The U-S Supreme Court dealt a blow to public sector unions today. Their ruling makes a first amendment case for employees to opt-out of union dues.
The lead plaintiff on the case is a child support specialist with the state of Illinois: Mark Janus. Janus’s attorneys argued being required to pay union dues violated his right to free speech.
The 5 conservatively leaning justices in the majority say even if union dues aren’t going to expressly political purposes, requiring people to pay them goes against the first amendment.
But critics say that since unions represent – and negotiate contracts for – all employees at a workplace — members or not — not paying dues is a free ride.
U.S. Representative Mark Pocan of Black Earth is disappointed with today’s ruling.
“This is a real blow to working families,” Pocan says.
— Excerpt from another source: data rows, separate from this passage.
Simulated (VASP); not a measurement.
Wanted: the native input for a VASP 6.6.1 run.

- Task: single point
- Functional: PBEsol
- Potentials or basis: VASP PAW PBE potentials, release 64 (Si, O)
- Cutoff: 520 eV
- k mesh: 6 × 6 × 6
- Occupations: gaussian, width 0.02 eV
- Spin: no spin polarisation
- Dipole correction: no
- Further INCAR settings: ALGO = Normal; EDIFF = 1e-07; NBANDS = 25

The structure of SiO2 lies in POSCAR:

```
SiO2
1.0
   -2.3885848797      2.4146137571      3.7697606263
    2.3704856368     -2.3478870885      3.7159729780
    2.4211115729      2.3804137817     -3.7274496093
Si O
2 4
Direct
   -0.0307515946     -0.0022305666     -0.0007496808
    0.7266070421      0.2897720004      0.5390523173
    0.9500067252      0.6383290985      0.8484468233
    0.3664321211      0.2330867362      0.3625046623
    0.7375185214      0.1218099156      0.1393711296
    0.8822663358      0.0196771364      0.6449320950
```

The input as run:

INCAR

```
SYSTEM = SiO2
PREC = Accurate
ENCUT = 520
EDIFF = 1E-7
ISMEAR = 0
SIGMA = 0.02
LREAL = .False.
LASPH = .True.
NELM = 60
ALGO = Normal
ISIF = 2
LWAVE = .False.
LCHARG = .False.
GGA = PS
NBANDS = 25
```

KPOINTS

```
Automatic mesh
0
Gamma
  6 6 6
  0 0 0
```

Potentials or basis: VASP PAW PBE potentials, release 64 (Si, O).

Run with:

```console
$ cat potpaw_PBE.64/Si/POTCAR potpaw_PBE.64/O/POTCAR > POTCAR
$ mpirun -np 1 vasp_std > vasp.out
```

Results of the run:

The decision this morning overturns a 1970s Supreme Court ruling that confirmed agency fees for unions were constitutional.
Other Democrats in the U.S. House of Representative also called out what they see as exacerbating a free-rider problem with unions. That includes Representative Donald Norcross from New Jersey.
“A divided court made the decision that there is such a thing as a free lunch,” Norcross says. “If the court’s decision on Janus was applied to the U.S. government, we would have people that wouldn’t pay taxes, but still enjoy the national defense budget, public safety.”
Pocan says Wisconsin is no stranger to efforts to weaken unions. In 2011, Gov. Scott Walker’s controversial Act 10 took away collective bargaining rights for most public-sector unions and let state and county workers at unionized offices opt out of paying dues. In 2015, Wisconsin became a “right to work” state which lets workers at private companies that are unionized opt out of paying union dues.
Michael Horecki of AFSCME Wisconsin says that though today’s Supreme Court ruling doesn’t apply to Wisconsin workers, he thinks it will motivate union organizing.
“This law does not kick anybody out of the union,” Horecki says. “It just gives anybody the option to quit, so that means that we have the opportunity to have conversations.”
Horecki says that, unlike in Wisconsin, many public workers across the country still retain the right to bargain over benefits and working conditions.